Fight in the Wrong Way (no. 31 in our list of IP mistakes)

The ideal solution provides all the intended benefit of a solution without any drawback.  Given this in an IP illustration, the ideal solution for patent enforcement is to have all the benefits of an enforced patent with no drawbacks, which when you drill down means to have enforcement without needing to enforce.  To carry it over further to classical strategy, as described by the ancient philosopher Sun Tzu, it means to win without fighting.

Winning without fighting is an ideal solution that you can achieve with forethought in IP strategy.  Sometimes, however, you will need to actually enforce your IP with all the drawbacks that can ensue.  Still, using the ideal enforcement strategy as a planning direction, you may be able to avoid fighting the wrong way.

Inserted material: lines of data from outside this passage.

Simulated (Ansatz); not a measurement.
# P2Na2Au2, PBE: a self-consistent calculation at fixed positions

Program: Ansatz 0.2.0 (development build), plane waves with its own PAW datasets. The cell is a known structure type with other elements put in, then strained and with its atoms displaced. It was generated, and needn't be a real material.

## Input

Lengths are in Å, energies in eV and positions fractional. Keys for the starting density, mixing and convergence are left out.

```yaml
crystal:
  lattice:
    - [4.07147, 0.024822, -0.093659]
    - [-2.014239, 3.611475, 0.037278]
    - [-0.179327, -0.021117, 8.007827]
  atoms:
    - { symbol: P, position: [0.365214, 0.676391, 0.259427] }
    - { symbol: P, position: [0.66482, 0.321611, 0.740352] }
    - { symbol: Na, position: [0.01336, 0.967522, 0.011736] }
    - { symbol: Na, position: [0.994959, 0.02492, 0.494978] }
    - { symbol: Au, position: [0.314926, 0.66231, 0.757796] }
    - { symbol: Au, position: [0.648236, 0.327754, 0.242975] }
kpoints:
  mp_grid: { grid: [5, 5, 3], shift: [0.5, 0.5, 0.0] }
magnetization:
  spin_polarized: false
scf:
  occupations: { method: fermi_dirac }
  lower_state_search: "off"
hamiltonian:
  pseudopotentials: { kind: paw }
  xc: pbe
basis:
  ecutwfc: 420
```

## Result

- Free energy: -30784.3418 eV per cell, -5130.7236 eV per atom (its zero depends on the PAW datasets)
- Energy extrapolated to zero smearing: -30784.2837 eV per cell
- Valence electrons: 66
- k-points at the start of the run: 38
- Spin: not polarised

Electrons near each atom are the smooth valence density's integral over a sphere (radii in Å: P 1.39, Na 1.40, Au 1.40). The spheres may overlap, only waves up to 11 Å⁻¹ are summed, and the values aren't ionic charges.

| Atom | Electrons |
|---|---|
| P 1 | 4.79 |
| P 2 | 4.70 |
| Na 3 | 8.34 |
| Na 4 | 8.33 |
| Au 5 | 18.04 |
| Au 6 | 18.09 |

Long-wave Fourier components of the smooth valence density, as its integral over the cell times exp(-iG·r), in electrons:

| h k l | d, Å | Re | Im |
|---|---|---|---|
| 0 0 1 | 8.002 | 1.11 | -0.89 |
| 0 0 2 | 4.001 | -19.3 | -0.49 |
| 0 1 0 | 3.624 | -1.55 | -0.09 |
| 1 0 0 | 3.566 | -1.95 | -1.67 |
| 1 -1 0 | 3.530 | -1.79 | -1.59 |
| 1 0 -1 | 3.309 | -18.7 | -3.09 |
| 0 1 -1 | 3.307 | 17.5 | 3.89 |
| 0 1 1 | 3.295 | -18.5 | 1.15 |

First, an IP trial is likely to be your costliest way to fight.  It may still be the right way in your given circumstance, and is often the wrong way if you had other options.  For example, maybe you could have used the threat of a court trial to achieve your end without actually going to trial.  Just as in real wars, people tend not to engage in them unless they believe they can win well or believe they have no choice.  Sometimes avoiding wars involves communicating ample evidence to dissuade a false belief or to show that a suitable option besides fighting exists.

Along the idea of paper, scissors, rock, sometimes a better way to fight does not involve a clash of two rocks, scissors, or pieces of paper – like-IP against like-IP – but leveraging one asset against another type of asset.  A patent may defeat a brand, a brand may defeat a patent, or an apparently unrelated resource like a better sales team may prove decisive at winning a fight at something closer to the ideal – all benefit no drawback.  Comparative benefits over drawbacks equations – benefits/drawbacks – can be your basis for determining whether you fought the right way.

(This is number 31 in our list of IP mistakes and how to avoid them.)